PRYOR, Okla. – Traci Rabbit stood at an island inside her studio with unfinished paintings hanging around the room. Instead of working on her own pieces, she was spending time offering advice to Talon Kingfisher.
“Never sell your copyright,” she said as Kingfisher nodded, absorbing the information. “You can license it, but always hold on to the copyright. That goes for your dad’s work, too.”
Rabbit and Kingfisher share many similarities. Both are Cherokee citizens from Mayes County. Both are artists. Both honed their skills from their fathers.
A difference is Rabbit is an experienced artist, who honors her late father’s legacy by offering an annual Bill Rabbit Legacy Art Scholarship that provides a student $1,000 for a school year. This year’s recipient is Kingfisher, a Salina native entering his third year at Rogers State University.
“I’m extremely honored to be awarded this scholarship,” said the soft-spoken Kingfisher. “It means a lot to be recognized by Traci and to have a scholarship in her father’s name.”
Kingfisher started drawing at an early age, but his focus turned to playing music in his teenage years. He still spent time in the studio with his father, Dino, learning how to do acrylics and dabbling in the art himself.
As he progressed through high school, Kingfisher’s attitude shifted and he began to take his art more seriously.
Five years later, he is on course to earn a bachelor of fine arts with an emphasis in studio art. He currently has artwork hanging in numerous Cherokee Nation facilities, including the Cherokee Nation Veterans Center, Hard Rock Hotel & Casino Tulsa, and Cherokee Casino and Hotel Roland.

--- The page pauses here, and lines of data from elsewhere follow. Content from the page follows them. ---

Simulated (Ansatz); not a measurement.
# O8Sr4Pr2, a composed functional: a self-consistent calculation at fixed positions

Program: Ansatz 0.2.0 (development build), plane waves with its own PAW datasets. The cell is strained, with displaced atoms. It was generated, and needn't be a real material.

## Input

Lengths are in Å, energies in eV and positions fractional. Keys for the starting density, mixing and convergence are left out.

“I love to paint animals that are native to the area and connect back to ancient Cherokee culture,” Kingfisher said. “I really enjoy painting woods sceneries. My dad has been a major influence on me.”
For a student to earn the Bill Rabbit Legacy Art Scholarship, one must be a Cherokee citizen who lives in the Cherokee Nation jurisdiction. Rabbit said the student has to be actively involved in any form of art, including music, but can be majoring in other fields like business or marketing.
When she launched the scholarship three years ago, Rabbit quickly learned how tough it is to get the word out to students, so she partnered with Cherokee Nation Foundation. The foundation accepts the applications and essays and then hands them over to Rabbit, who chooses the recipient.
“I had been watching Talon’s work for a while,” Rabbit said. “I had judged some of his work in competitions and knew his family background, so it wasn’t hard to choose him. I know great talent when I see it.”
Funding for the scholarship is generated from a silent auction at the annual Cherokee Art Market and from donor contributions. Rabbit also sells a special shirt in her studio and at art shows to help raise funds.
“My goal is to help keep the arts alive in the Cherokee Nation,” Rabbit said. “With reduced arts funding and programs being cut in schools, we need to do what we can to ensure future generations continue to tell our story through art.”